My wife and I both had incidents in our parents homes with natural gas that shaped our concerns about the safety of natural gas.
"According to a 2020 report by the NFPA, households with electric stoves reported fires at a rate 2.6 times higher than those with gas stoves. Equally staggering, the death rate of electric-run households was 3.4 times higher than those with gas appliances — and the injury rate was nearly five times greater."
From the actual report: "Ranges or cooktops were involved in 61 percent of reported home cooking fires, 87 percent of cooking fire deaths, and 78 percent of cooking fire injuries. Households that used electric ranges showed a higher risk of cooking fires and associated losses than those using gas ranges."
"Although 60 percent of households cook with electricity four out of five (80 percent) ranges or cooktops involved in reported cooking fires were powered by electricity.
Population-based risks are shown below,
• The rate of reported fires per million households was 2.6 times higher with electric ranges.
• The civilian fire death rate per million households was 3.4 times higher with electric ranges.
• The civilian fire injury rate per million households was 4.8 times higher with electric ranges than in households using gas ranges.
• The average fire dollar loss per household was 3.8 times higher in households with electric ranges.
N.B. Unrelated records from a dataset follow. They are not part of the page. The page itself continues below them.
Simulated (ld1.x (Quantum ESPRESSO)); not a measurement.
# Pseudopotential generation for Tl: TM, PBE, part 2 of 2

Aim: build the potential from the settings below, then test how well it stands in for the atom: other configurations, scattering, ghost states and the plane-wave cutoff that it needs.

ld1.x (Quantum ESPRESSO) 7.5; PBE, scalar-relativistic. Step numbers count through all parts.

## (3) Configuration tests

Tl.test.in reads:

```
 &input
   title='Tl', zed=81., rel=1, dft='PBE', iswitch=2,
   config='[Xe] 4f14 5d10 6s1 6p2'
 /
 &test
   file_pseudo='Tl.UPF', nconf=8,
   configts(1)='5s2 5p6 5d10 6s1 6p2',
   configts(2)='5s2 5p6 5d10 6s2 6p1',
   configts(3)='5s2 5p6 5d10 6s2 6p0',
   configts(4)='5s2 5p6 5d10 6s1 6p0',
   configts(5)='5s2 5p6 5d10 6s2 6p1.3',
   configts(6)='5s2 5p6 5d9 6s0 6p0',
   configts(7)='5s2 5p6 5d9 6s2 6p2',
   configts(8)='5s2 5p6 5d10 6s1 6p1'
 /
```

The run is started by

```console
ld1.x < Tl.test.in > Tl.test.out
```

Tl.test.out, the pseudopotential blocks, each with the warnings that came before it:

Some info from the report: "It is sometimes less obvious that an electric burner is turned on or is still hot than it is with gas burners. In addition, once turned off, it takes time for an electric burner to cool." They point to updated standards put in place in 2018 with electric ranges that will take a long enough time to filter through all the households (houses, condos, apartments, townhouses, duplexes, etc) so existing households have that risk even more.
**Data points for stats above are from 2014-2018 with the report reviewing of data from trends of 1980s, 1990s and earlier 2000s for risk factor changes.